Race Rewind: Looking back at the Sylvania 300

rbonnell@charlotteobserver.comSeptember 22, 2013 

Not so memorable return for Labonte

Bobby Labonte’s return to Sprint Cup after a three-race absence wasn’t anything like what he hoped.

Labonte missed three weeks after he tumbled over the handlebars of his bicycle, breaking three ribs and suffering a slight lung tear. He uses cycling as training, typically riding every other day.

The front tire of that bike failed, sending him to the asphalt. He was ready to go in Sunday’s Sylvania 300, but 51 laps into the race Labonte lost a left rear tire on his Toyota, causing him to wreck with David Gilliland’s Ford.

How the Chase contenders fared

1 Matt Kenseth (2,111 points): Teammate Kyle Busch said Kenseth’s No.20 rolled off the hauler fast. Kenseth said the 500th start paint job on his car made him feel old. You wouldn’t think so the way he drove.

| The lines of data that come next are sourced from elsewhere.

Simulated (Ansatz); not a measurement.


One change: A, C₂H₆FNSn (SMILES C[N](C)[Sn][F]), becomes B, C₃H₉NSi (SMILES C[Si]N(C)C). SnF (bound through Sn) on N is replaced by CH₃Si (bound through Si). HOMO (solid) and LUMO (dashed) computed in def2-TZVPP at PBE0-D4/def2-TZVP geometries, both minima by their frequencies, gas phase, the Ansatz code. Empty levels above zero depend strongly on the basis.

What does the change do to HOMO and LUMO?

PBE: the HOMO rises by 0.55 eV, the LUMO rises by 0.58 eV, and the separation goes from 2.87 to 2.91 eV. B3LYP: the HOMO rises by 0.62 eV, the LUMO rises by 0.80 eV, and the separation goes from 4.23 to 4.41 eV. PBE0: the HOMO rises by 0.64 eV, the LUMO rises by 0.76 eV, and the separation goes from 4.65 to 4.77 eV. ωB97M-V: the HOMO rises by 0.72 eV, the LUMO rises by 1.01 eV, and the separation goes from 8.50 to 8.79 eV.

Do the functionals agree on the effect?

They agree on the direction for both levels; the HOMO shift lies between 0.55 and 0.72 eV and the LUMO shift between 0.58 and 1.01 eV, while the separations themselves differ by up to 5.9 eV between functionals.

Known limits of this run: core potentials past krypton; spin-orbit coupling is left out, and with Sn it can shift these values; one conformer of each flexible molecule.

2 Kyle Busch (-14): Busch said it would have been interesting had he chased down Kenseth in a teammate-vs.-teammate showdown at the end. “It would have been interesting. … I’m glad I didn’t get there,” Busch joked.

3 Jimmie Johnson (-18): He spent the end of the race chasing after Greg Biffle but could never get around Biffle’s bumper. There weren’t the pit-stop problems that threw off the No.48 team at Chicagoland.

4 Carl Edwards (-36): One loose run sent Edwards way back in the field, so he felt finishing ninth was a strong finish, all things considered.

5 Greg Biffle (-38): Flat tracks haven’t been a favorite of the No.16 team, so finishing third had to be a delight. Biffle was convinced this would have been a great finish had the race gone another handful of laps.

6 Kevin Harvick (-39): Engine concerns over the final 90 laps kept Harvick from making any noise down the stretch, finishing 20th.

7 Kurt Busch (-40): He didn’t like how his car handled early, wanting to go into the pits for major set-up changes. Considering all of that, finishing 13th probably was the least this race could have damaged the No.78 Chevy’s chances.

8 Jeff Gordon (-42): Overshooting his pit stall was a major setback. Gordon had been among the leaders and slipped to 22nd on the result as a result.

9 Ryan Newman (-47): Newman was thrilled to win the pole because it’s so hard to pass on this flat, short track. But frequent handling problems negated that advantage, as Newman finished in the pack at 16th.

10 Clint Bowyer (-48): That 17th-place finish was a classic example of how hard it is to race in a pack in Loudon, where passing is such a challenge.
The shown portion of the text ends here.